Destroyed tents, soaked clothes and shit-stained everything. Standing, dripping, in a queue for over 2 hours in the torrential rain and gale force winds for a jumper, only to return to a flooded tent, with nowhere to dry anything, wet, freezing to death, was the everyday reality.
The evenings consisted of another run and jump attempt onto the back of a train, fall off or get caught, pepper sprayed and beaten by the police before being locked up for up to 20 days in order to be “taught a lesson”. Some told me it was worth it. Others didn't. A Syrian Social Anthropologist who had been in the camp for 4 months said to me "at least here, I have a chance of survival". Return home and be killed was his alternative.
In the Jungle I was greeted with smiles and warmth. “How are you?” I was asked, “where are you from?", "would you like some tea?", people offering to share what little they had. The spirit of these individuals, in such disgusting circumstances was unbelievable.
During distribution I found myself apologising to everyone for the weather. For the UK and French government. For our inaction. For the fact that we sit at home and go "that's awful!" and then do nothing. "How the hell is this happening", "this makes no sense", "I don't understand", I found myself repeating over and over again. How have we come this far in civilization, how are we this technologically advanced, for people to still be denied food, water and shelter. The fact that this is happening right in front of us, not in some far away land we are told is "inaccessible"/ "not our problem" and still do nothing, when we are all able to, is inexcusable.
We are lucky enough to be born in a peaceful and prosperous country. Not everyone has such luck.
Your political orientation is irrelevant. Your views on border control and immigration policy are irrelevant. Nobody should be living like this Anywhere, and most certainly not in a country as wealthy and as capable as France. Anyone and everyone can do something.
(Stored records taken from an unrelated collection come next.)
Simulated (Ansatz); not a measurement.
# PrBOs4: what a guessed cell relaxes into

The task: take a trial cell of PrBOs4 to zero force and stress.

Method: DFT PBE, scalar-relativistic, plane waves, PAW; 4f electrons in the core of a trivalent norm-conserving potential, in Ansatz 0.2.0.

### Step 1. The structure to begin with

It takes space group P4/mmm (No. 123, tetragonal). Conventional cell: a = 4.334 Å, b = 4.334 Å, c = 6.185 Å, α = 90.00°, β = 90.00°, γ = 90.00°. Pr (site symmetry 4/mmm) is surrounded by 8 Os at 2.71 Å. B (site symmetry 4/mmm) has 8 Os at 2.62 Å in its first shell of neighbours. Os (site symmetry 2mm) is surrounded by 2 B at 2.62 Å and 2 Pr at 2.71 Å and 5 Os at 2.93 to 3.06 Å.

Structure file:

Calaid, the organisation we volunteered with is doing everything it can and is volunteer-run. We spent days sorting clothes, shoes and supplies in the Warehouse, and building and distributing in the Jungle. The piles and piles of unsorted clothes and shoes; and undistributed food and supplies is frustrating: their are simply not enough volunteers or vans. The governments/ the UN are doing NOTHING whatsoever, so it really is down to us. Even volunteering for 1 day can make a huge difference. Its not for someone else to do, its for all of us to do.